Saint Judas

Saint Judas by James Wright

When I went out to kill myself, I caught
A pack of hoodlums beating up a man.
Running to spare his suffering, I forgot
My name, my number, how my day began.
How soldiers milled around the garden stone
And sang amusing songs; how all that day
Their javelins measured crowds; how I alone
Bargained the proper coins, and slipped away.
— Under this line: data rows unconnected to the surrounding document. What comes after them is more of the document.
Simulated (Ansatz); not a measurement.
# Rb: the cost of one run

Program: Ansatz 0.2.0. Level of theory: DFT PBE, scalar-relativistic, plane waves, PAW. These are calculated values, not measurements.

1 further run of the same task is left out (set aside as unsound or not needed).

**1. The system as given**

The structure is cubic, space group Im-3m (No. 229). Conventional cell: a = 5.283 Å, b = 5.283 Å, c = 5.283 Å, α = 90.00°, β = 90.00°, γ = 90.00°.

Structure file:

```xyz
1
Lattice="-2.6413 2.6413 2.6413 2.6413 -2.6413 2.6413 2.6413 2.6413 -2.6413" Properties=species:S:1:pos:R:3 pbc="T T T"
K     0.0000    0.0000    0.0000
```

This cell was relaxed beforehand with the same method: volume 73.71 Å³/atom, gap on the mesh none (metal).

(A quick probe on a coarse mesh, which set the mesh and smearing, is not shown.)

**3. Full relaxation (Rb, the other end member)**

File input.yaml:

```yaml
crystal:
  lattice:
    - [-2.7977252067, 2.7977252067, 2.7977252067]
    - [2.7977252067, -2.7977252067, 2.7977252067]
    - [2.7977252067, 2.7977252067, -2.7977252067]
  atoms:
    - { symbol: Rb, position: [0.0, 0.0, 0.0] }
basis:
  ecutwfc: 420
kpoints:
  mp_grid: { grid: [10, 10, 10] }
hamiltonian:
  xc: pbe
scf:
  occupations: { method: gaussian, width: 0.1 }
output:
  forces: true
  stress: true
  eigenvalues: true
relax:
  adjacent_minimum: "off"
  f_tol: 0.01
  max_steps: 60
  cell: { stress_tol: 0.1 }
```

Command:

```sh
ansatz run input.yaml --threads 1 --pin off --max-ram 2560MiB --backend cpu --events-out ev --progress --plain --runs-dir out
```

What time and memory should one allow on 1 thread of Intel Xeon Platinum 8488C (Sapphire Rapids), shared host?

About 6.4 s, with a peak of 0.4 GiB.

Banished from heaven, I found this victim beaten.
Stripped, kneed, and left to cry. Dropping my rope
Aside, I ran, ignored the uniforms:
Then I remembered bread my flesh had eaten,
The kiss that ate my flesh. Flayed without hope,
I held the man for nothing in my arms.

What character in all of scripture is more reviled than Judas Iscariot? (Pontius Pilate? King Herod?) I love the way this poem challenges me to consider a strange possibility-that a person who is beyond redemption can still choose to do good. I wonder about people who feel that they are lost, unredeemable. Do they choose to be kind, to be merciful, to be good? If there is no hope of eternal reward (or earthly reward for that matter), why be good? Why be kind?

So, this is my last post on Times and Seasons. Thanks for the opportunity to share my thoughts with you, and for all of your comments. If I’ve learned anything about my experience here, it is that blogging is a lot harder than it looks! Some of my most brilliant ideas for blog topics sound so blah and boring when I write them out (which probably says more about my ideas and my writing skills than anything else).

Anyway, I’ve also learned that there are some really great people out there in blogland. And while I may not agree with some of the opinions expressed here, it is wonderfully edifying to read well reasoned, thoughtful responses to difficult questions; something rare in daily discourse.

May The Lord bless you and keep you.

Elisabeth

15 comments for “Saint Judas

  1. Thank you for writing Elisabeth. Beyond redemption, nihilism? If so, it wouldn’t really matter what you did. Why not be kind? You have nothing to rebel against. Thus Spake Zarathustra.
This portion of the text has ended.